On the other side, Zhan et al. proposed in [8] a multi-UAV relaying network between a group of users and a distant base station to establish a single-hop communication between ground users and the base station. In this work, a fixed-wing UAV relay communication node was used. Specifically, the communication link between the relay node and the ground users was described using free-space pathloss model. The authors concentrated on the physical communication layer, link efficiency, message error rate, and the ground device handoff mechanism for switching between relay nodes.

Moreover, the topic of relay selection for UAV-assisted vehicular ad hoc networks (VANETs) was investigated in [13]. They investigate multi-UAV collaboration, the network communication node motion model, and the quality of service for air-to-surface connections for UAV relaying in VANETs.

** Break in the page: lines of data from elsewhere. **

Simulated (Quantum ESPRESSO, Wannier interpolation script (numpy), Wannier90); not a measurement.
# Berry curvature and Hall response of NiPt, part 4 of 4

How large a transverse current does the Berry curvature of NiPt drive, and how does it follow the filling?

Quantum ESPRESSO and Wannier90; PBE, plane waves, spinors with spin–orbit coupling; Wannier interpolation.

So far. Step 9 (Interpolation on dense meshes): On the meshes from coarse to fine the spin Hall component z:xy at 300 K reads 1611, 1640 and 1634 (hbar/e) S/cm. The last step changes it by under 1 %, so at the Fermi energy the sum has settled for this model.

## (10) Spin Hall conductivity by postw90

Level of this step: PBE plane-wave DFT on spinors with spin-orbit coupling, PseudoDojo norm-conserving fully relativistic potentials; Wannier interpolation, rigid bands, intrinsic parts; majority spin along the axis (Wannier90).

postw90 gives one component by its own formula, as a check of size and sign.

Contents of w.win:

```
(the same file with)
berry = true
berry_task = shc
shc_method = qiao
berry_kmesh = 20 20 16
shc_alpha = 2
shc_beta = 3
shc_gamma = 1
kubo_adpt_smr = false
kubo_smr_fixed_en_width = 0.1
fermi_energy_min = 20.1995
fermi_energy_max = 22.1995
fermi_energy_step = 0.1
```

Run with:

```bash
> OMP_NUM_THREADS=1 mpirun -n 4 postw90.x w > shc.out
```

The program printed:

In [14], the authors take advantage of two sleep-scheduling policies for massive machine-type communication devices, namely, the multiple vacation policy and the start-up threshold policy, which are defined in the context by three different multiple access protocols: time-division multiple access, frequency-division multiple access, and non-orthogonal multiple access. Furthermore, under the constraints of energy harvesting power, status update rate, and stability conditions, they develop closed-form formulas for the massive machine-type communication devices system’s peak age of information (AoI), which are formulated as the optimization objective. By fixing the status update rate, an exact linear search-based approach is proposed for finding the optimal solution. A low-complexity concave-convex technique is also proposed as a design alternative for finding a near-optimal solution by transforming the original problem into a form represented by the difference of two convex problems. The authors in [15] study an AoI-energy-aware data collection system for UAV-assisted Internet of Things (IoT) networks using age of information as a performance metric to assess the temporal correlation among data packets consecutively sampled by the Internet of Things devices. By optimizing the UAV flight speed, hovering sites, and bandwidth allocation for data collection, they aim to reduce the weighted sum of predicted average AoI, UAV propulsion energy, and transmission energy at IoT devices. By adding a deep neural network for feature extraction, they develop a twin-delayed deep deterministic policy gradient-based UAV trajectory planning algorithm to deal with the multidimensional action space. In [16], the authors study an energy-efficient computation offloading technique for UAV-mobile-edge computing (MEC) systems with a focus on physical-layer security. For secure UAV-MEC systems, they design a set of energy-efficiency challenges, which are subsequently transformed into convex problems. Finally, the optimal solutions for both active and passive eavesdroppers are found.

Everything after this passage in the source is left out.